Drew Limsky joined Lifestyle Media Group in August 2020 as Editor-in-Chief of South Florida Business & Wealth. His first issue of SFBW, October 2020, heralded a reimagined structure, with new content categories and a slew of fresh visual themes. “As sort of a cross between Forbes and Robb Report, with a dash of GQ and Vogue,” Limsky says, “SFBW reflects South Florida’s increasingly sophisticated and dynamic business and cultural landscape.”

Limsky, an avid traveler, swimmer and film buff who holds a law degree and Ph.D. from New York University, likes to say, “I’m a doctor, but I can’t operate—except on your brand.” He wrote his dissertation on the nonfiction work of Joan Didion. Prior to that, Limsky received his B.A. in English, summa cum laude, from Emory University and earned his M.A. in literature at American University in connection with a Masters Scholar Award fellowship.

Limsky came to SFBW at the apex of a storied career in journalism and publishing that includes six previous lead editorial roles, including for some of the world’s best-known brands. He served as global editor-in-chief of Lexus magazine, founding editor-in-chief of custom lifestyle magazines for Cadillac and Holland America Line, and was the founding editor-in-chief of Modern Luxury Interiors South Florida. He also was the executive editor for B2B magazines for Acura and Honda Financial Services, and he served as travel editor for Conde Nast. Magazines under Limsky’s editorship have garnered more than 75 industry awards.

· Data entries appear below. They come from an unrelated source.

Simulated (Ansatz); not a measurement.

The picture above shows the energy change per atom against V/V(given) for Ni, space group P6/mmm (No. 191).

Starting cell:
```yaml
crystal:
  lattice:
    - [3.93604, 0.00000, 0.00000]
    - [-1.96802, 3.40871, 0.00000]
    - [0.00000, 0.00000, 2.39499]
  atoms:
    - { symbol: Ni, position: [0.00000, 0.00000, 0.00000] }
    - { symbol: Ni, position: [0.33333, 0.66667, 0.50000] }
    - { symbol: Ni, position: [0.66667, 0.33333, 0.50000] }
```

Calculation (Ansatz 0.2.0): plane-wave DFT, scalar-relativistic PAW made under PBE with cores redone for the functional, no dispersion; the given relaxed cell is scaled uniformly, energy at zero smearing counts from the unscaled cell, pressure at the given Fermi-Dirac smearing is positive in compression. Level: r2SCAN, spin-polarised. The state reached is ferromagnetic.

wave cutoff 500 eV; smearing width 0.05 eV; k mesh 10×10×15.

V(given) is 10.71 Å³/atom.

He has also written for many of the country’s top newspapers and magazines, including The New York Times, Washington Post, Los Angeles Times, Miami Herald, Boston Globe, USA Today, Worth, Robb Report, Afar, Time Out New York, National Geographic Traveler, Men’s Journal, Ritz-Carlton, Elite Traveler, Florida Design, Metropolis and Architectural Digest Mexico. His other clients have included Four Seasons, Acqualina Resort & Residences, Yahoo!, American Airlines, Wynn, Douglas Elliman and Corcoran. As an adjunct assistant professor, Limsky has taught journalism, film and creative writing at the City University of New York, Pace University, American University and other colleges.